If you want to go into property investment, you need to do so with your eyes open.
Real estate has become the tech stock of the 2000’s, the investment that everyone seems to think will be the ticket to easy wealth. And why shouldn't investors be snapping up property? After all, mortgage rates are low and the housing market in some parts of the country is still hot. How hard could it be? Slap on a new coat of paint, put some flowers in pots by the front door, put a "For Rent" sign in the yard, and start counting the cash. If you want to go into property investment, you need to do so with your eyes open.
Following are the 10 most common mistakes made by new real estate investors:
1. Falling in love with the property.
You need to stop thinking like a homeowner and start thinking like a business owner.
2. Not performing your due diligence.
This is more than just an inspection of the property, although that's essential. It's also a thorough investigation of your area's current rental market. What are the vacancy rates and average rents for comparable properties? What's the average age of the rental housing stock? How is the neighbourhood zoned? What are the government regulations about rental properties?

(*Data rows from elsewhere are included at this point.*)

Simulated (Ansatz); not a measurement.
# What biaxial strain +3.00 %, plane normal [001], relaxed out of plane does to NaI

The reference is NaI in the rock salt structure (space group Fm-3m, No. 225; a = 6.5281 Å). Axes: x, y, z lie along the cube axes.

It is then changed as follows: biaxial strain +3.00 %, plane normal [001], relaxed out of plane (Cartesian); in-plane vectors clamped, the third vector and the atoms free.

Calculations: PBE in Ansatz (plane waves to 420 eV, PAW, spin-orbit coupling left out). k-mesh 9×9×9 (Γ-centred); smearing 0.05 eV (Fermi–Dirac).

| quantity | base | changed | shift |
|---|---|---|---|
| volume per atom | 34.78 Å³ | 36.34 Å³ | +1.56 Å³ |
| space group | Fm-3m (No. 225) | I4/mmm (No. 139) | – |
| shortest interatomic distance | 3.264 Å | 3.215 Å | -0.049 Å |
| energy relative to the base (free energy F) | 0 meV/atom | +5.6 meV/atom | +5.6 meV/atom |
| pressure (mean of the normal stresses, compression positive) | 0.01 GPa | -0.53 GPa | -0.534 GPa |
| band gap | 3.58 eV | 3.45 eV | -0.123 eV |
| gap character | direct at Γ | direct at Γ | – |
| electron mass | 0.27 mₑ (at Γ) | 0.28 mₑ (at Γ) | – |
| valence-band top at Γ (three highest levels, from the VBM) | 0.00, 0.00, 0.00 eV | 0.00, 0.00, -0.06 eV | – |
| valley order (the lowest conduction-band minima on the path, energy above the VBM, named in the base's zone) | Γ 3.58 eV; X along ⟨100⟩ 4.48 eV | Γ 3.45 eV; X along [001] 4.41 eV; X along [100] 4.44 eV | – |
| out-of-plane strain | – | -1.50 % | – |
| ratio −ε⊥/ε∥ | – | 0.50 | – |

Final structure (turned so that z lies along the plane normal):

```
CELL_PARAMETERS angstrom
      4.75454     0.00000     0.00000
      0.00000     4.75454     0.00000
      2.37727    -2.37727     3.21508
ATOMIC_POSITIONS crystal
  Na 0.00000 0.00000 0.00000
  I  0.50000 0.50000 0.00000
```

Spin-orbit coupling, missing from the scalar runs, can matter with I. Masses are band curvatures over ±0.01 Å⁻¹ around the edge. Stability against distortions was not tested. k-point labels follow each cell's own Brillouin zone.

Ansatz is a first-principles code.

3. Forgetting the rule of home improvements.
It will always take three times the money and twice as long as you estimate to get a property ready to rent. Or is that twice the money and three times longer? Either way, you need to build that extra cost into your expenses.
4. No cash reserves.
Ask anyone in real estate long term (or any other business, for that matter), and they will tell you the two most important words for survival are: cash flow. In order to stay in real estate long term, you need cash reserves. Buying real estate with a small or zero deposit is easy; handling negative cash flow, repairs, and other expenses in the meantime is the trick. In fact, if you can handle the bad times, you will always come out on top. Lack of cash reserves puts unnecessary pressure on you to do substandard repairs, accept less than qualified tenants, and give into tenants' demands for fear of vacancy. When you have a sufficient cash reserve, you act rationally.
5. Not pre screening tenants.
New landlords can get very excited about prospective tenants who show up, take one look at the place, hand them a cash deposit, and want to move in that weekend. Don't do it. When selecting renters make them fill out an application, and check their credit, employment and rental history before you take a dollar from them. It's a much more expensive -- and potentially nasty -- headache to evict a bad tenant than to have a property sit vacant for a couple of months.
6. Investing blind
Real estate is one of the few investments in which risk is directly proportional to knowledge. True, it has a higher learning curve than investing in the stock market, but there's no proof that having knowledge of the stock market reduces risk. I read a comment on a real estate discussion group on the Internet. In response to an inquiry as to whether a particular seminar or training program was worth the money, someone answered, "Why waste your money on that stuff? Just use your money as a deposit and learn as you go." This is probably the worst advice you could ever give a beginner. Money for deals is easy to find if you can find good deals. But, you won't know what a good deal is without having first invested in your education! The more knowledge of investing techniques, financing, acquisition, negotiating and, of course, your local marketplace, the less risky your investments will be. A bargain real estate purchase will generally always be a safe investment; a bargain stock purchase isn't. After all, who says the company you bought into will be in business next year?
7. Investing long-distance.
Unless your rental property is in a spot you love to visit regularly, such as a lake or the beach, keep your rentals very close to home. Otherwise, you'll eat up your profits by driving back and forth to manage the property or by paying someone to make repairs for you.
8. Paying too much for the property.
If you're embarrassed to make a low-ball offer to a seller, don't invest in real estate. You can never know a sellers circumstances and an offer you think will be unacceptable may be very acceptable to the seller. Don’t assume anything.
9. Not studying the competition.
Why does the guy across the street rent his property the same day someone moves out and yours sits vacant for months? He might not be very picky about whom he rents to, but he also might have lower rents or have gone to a little extra effort to present the property.
10. Being underinsured.
Insurance on rental property goes beyond insuring the building against fire or natural disaster. You need to look at comprehensive landlord insurance. There are too many horror stories about destroyed rental properties to not take out this type of insurance. Most major insurance companies now offer this product, which will not only cover you for damage to the property but also loss of rent.